Member Profile: All Lift Service Company

All Lift Service Company: Serving With Authenticity

By Nicole Needles

For 50 years, All Lift Service Company has provided the “All Lift Difference” and plans on doing so for years to come. From a family business to a 68-employee company with three facilities, All Lift has been diligently serving the material handling industry.

John P. Gelsimino founded All Lift Service Co. Inc. in 1972 as one man in a van. After 50 years in business, the Ohio company is a forklift dealership representing CLARK, Komatsu, BYD, NobleLift and Columbia. Another company under this umbrella, All Industrial Engine Service, remanufactures forklift engines and sells them to other forklift truck dealers throughout North America. In addition, they have a standalone battery business named Arcon Equipment Inc. What packs a punch behind all these facets of All Lift is their diversified material handling model.

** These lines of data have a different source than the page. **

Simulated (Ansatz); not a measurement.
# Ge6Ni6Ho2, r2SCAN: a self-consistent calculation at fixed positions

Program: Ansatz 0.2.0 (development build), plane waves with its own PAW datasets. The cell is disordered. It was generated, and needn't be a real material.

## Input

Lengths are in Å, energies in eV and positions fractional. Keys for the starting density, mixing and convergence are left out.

John L. Gelsimino, current President of All Lift Service Company and MHEDA Chairman of the Board, says this diversified model sets them up for a rebuilding era that he believes is coming in the economy.

“Back in the day, not everyone bought new. They would rebuild everything because the price of new and the financing wasn’t available,” he said. “So as we go into a high interest rate environment and potentially a slowing economy, I think we’re going to go back to a rebuilding mentality, and our diversified businesses are set up very well for that.”

“It’s not some magic switch that cures everything,” Gelsimino said. “But it’s a way you can talk about culture every single day before there are issues and have some sort of guiding light of where you’re trying to go and how you’re trying to operate.”

He thinks bridging the gap between the seasoned and incoming workforce is essential. He says the seasoned crew was taught these fundamentals but may not be applying them every day, and the younger workforce often needs to be taught in terms of the workplace. This sharing of knowledge gives everyone an equal playing field and a way to develop professionally alongside colleagues from all career and life stages.

“It’s called work for a reason,” he said. “Not every day is rainbows and unicorns. But the goal here is we want people to enjoy going to work. Whoever can recruit, train and retain the next generation of workers will win in the long run. To me, the fundamentals outweigh any mission statement of a full-service material handling dealership.”

Cultivating a positive work environment is critical since the work is difficult and often taxing, which reflects the material handling industry.

“This is not a remote-owner business. This is an all-hands-on-deck, every single day, bloody knuckles street fight,” Gelsimino said. “Whoever works the hardest wins. This business, I always say, can make a grown man cry.”

While this might not sound like some people’s idea of fun, this perspective is what many love about the business. It is an ever-changing environment, and because it is so complex, it has many more opportunities for those willing to go after them.

“Thirty or 50 years ago, most employees were all the same age. Most of the employees had the same work ethic. Most of them had a common goal to support their family, grow with the company and have long-term employment. What’s changed is the availability of people and their priorities, and the technology has become far more sophisticated,” he said.

While the forklift business is the same at its core, because of the more advanced and complicated technology, it’s become more integral to perfect training processes and to ensure everyone pays attention to the details. Luckily, the human element of the business remains the same, and forklifts break and get fixed again.

When asked how All Lift will evolve with the industry, Gelsimino said, “I see continued growth in our diversified business. I see more growth organically. I see more growth through acquisition. I see financial stability due to the conservative nature of how we run the business.”

This growth is essential because customer demands have changed. All Lift has found that customers demand more communication and immediate service. This communication gap is something All Lift, as well as many other businesses, are striving to improve each day. One resource that Gelsimino notes as vital is technology and data that works for all levels of the dealership.

Another concept that customers are looking for is intralogistics. Many companies are incorporating the word in their business names to show they are adept and hopefully attract more customers. Gelsimino says that it’s vital for businesses to look into intralogistics, turnkey solutions and automation because that is where the industry is headed. As with everything, these trends and niche markets will ebb and flow with the economy.

Gelsimino prefers the word “vibe” for how they’ve set themselves apart. Anyone involved with the business – employees, suppliers, customers, etc. – can catch All Lift’s positive and genuine vibe.

“We are blessed to be in this great industry, and we show up each day and give it our best,” he said.